McLaughlin & Nardi, LLC’s employment attorneys represent teachers in all aspect of employment law. One of the most important areas of New Jersey employment law to teachers is the requirements for acquiring tenure.
Under the TEACHNJ ACT of 2012, acquisition of tenure went from three years to four years. There are several ways to meet this requirement. First, a teacher can work in her position for four full consecutive calendar years. Second, the teacher can serve for four consecutive school years, and begin employment in the following year; the common way this is expressed is “four school years plus a day.” Third, a teacher can attain tenure if her total time worked equals greater than four school years within any five consecutive school years. This final method allows a teacher to take time off to care for a baby without having to re start her tenure clock from day one.
However, there is an exception that provides that certain “time” does not count. New Jersey’s education laws provides that someone who is replacing another employee while that employee is out on a leave of absence, or period of disability or disqualification – a frequent example being a teacher who is hired to replace another teacher out on maternity leave – cannot use that replacement time to count for the acquisition of tenure. This is relatively straightforward in the case, for example, of someone who comes in to replaces a teacher who is out on maternity leave, and then loses her job when the first teacher returns. However, what about someone who is hired to replace a teacher on maternity leave, but then gets another teacher position and stays when mom returns to work? Can she count her original time because she is a permanent employee and her time was continuous, even if the initial time was served as a replacement? This is a far more difficult question for which until recently the courts had not spoken.

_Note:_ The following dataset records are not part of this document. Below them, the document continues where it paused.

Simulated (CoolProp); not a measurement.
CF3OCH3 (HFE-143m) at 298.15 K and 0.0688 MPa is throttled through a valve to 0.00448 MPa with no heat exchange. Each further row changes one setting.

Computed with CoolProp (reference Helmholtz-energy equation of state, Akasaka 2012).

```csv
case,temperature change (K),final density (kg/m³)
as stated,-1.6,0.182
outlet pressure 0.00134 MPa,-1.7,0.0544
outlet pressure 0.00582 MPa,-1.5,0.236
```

However, recently the Supreme Court of New Jersey finally addressed this question straight on. In that case, three teachers were let go by the Bridgewater Board of Education. If the time the spent as replacements for other teachers out on leave, they would have tenure. However, the Board of Education argued that this time should not count under the “replacement” exception to counting time for tenure. The teachers, obviously, argued that since they had been working straight for more than the time required for tenure, it should count. Two had received some form of notice that the time would not count, one did not.